On Tue, Jan 17, 2012 at 1:21 AM, Alexander Sack asac@linaro.org wrote:
On Mon, Jan 16, 2012 at 3:32 AM, Michael Hope michael.hope@linaro.org wrote:
Hi there. I have a style question. For the pre-built versions of gcc-linaro, should we release a i686 version that also runs on x86_64, or do separate i686 and x86_64 builds?
If we do just an i686 version then: * There's less to test * There's one 'linux' binary so less confusion on what to download and a simpler download page * Most end users will already have the 32 bit libraries due to Skype or Flash
but it has some downsides: * May not work 'out of the box' * Cryptic failures if you don't have the 32 bit libraries installed
Can we improve error reporting for those? Or maybe shipping a check-install script that probes for proper 32-bit libs?
On a 64 bit system with no 32 bit libraries at all then you see the scary and misleading '-bash: arm-linux-gnueabi-gcc: No such file or directory'. Bash tried to run the program, couldn't find the lib/ld-linux.so.2 loader, and fails.

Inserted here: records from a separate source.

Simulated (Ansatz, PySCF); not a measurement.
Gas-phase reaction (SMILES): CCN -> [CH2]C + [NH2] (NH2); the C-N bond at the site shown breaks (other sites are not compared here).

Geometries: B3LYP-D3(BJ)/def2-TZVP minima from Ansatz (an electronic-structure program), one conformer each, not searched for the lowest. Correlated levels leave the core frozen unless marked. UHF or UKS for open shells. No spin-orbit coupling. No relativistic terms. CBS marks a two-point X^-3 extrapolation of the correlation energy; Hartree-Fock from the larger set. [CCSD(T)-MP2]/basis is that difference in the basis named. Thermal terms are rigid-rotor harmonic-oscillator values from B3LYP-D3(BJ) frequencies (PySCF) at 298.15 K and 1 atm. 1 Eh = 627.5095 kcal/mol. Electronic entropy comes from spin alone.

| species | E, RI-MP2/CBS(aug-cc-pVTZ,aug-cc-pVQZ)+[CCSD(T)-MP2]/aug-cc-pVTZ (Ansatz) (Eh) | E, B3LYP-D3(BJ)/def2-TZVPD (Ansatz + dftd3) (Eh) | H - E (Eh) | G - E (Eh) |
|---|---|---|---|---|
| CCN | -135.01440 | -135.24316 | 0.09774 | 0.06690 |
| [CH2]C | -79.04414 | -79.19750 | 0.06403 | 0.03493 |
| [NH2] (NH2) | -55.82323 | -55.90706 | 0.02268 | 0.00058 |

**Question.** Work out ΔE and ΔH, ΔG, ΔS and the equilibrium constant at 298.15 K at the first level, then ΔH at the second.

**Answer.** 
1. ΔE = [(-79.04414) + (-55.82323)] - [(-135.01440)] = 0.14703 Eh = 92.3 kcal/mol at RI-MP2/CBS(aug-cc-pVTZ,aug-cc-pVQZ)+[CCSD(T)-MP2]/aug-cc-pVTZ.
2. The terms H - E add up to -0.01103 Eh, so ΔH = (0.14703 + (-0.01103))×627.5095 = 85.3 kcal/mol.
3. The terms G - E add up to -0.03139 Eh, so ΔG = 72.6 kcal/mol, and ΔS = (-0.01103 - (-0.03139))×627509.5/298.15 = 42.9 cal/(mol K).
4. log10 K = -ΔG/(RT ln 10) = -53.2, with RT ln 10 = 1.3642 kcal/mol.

I wonder if there's a fat binary style wrapper that can give you a more informative message. Say some 64 bit code that runs if you're on a 64 bit host that prints 'This is a 32 bit program. Please see README.txt for instructions on how to install the required 32 bit libraries.'
I like the 'hey, if something's wrong run check-install.sh' idea.
* Some users can't install extra packages and may not be allowed the 32 bit libraries
What libs are potentially missing? How many of those could get linked in statically?
Fairly minimal - just those provided by the LSB such as zlib, ncurses, libm, and libc. More esoteric libraries such as expat are already statically linked.
Unfortunately a clean 64 bit install doesn't even include a 32 bit libc. It feels wrong to statically link it.
Note that CodeSourcery's compiler is 32 bit only and dynamically links against libc.